Committee on schools proposed Liaison sought for county board ANNAPOLIS/SOUTH COUNTY -- Davidsonville * Edgewater * Shady Side * Deale

September 28, 1993|By Carol L. Bowers | Carol L. Bowers,Staff Writer Staff Writer Andrea F. Siegel contributed to this story.

Annapolis may soon have its own school board to monitor the progress of the 10 Anne Arundel County public schools located within the city limits, under a bill drafted by Alderman Carl O. Snowden.

The Ward 5 Democrat's legislation would create a nine-member standing committee on education to act as a liaison between the Annapolis City Council and the county school board.

"Historically, the city had no involvement with the schools because it was a county function," Mr. Snowden said. "We want to create a rapport so the citizens have some input."

Annapolis residents, like other county residents, may bring school-related concerns to local PTAs, Citizen Advisory Committees and school board members. One school board appointee must be from the legislative district that includes Annapolis.

Dorothy Chaney, who occupies that seat, said she is unsure what the function of the Annapolis committee would be and said the school board has had no problem communicating with the City Council. However, she said, the school board is open to hearing from many groups.

Similarly, board member Michael Pace said he would welcome participation by more parents -- provided the city's committee would not exclude other voices or serve as a political grandstand.

The proposed legislation is the latest in a series of efforts by Annapolis residents to influence the Board of Education's decisions.

In March, the city council and the county school board met for the first time ever to discuss plans for redistricting Annapolis area schools.

Shortly afterward, Adams Park residents successfully lobbied to have their neighborhood school re-opened as a bona fide elementary school. That building had housed the Learning Center, a program for students with behavior problems. A new home for the Learning Center is being constructed.

"At the first . . . meeting with the Board of Education, I learned that so much of what the Board of Education does and so much of what the city does impacts on one another," Mr. Snowden said. "We now realize development impacts directly on schools and we need some coordination in our efforts."

The council also is seeking to have more of a say in county school operations because, "when a citizen has a concern, it makes it appear you're passing the buck when you say, 'That's a county problem,' " he said.

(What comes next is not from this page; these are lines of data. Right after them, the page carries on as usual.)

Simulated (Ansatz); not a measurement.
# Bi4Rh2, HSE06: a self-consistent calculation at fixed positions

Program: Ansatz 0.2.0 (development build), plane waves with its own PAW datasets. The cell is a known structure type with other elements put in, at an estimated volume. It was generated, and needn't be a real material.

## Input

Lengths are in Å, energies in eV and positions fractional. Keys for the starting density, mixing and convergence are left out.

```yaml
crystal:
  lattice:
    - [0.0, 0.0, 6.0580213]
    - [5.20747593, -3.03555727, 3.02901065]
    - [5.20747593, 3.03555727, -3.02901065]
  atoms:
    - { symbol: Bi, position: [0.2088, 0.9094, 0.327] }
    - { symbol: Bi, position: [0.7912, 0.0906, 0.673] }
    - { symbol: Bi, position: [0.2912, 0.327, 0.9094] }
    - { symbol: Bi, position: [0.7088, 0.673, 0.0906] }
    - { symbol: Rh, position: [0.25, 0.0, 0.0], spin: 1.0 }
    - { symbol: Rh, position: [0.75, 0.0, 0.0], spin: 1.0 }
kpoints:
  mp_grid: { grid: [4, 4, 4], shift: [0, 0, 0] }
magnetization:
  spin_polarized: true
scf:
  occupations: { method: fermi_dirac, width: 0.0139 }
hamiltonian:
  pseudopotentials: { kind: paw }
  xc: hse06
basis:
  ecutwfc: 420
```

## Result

The proposed legislation, scheduled to be introduced Oct. 11, calls for each alderman and the mayor to each appoint a member to the education committee.

The committee members would be appointed to staggered, five-year terms.

In addition to establishing a rapport between the council and school board, the education committee would be responsible for an annual report assessing academics, discipline problems, redistricting and related issues.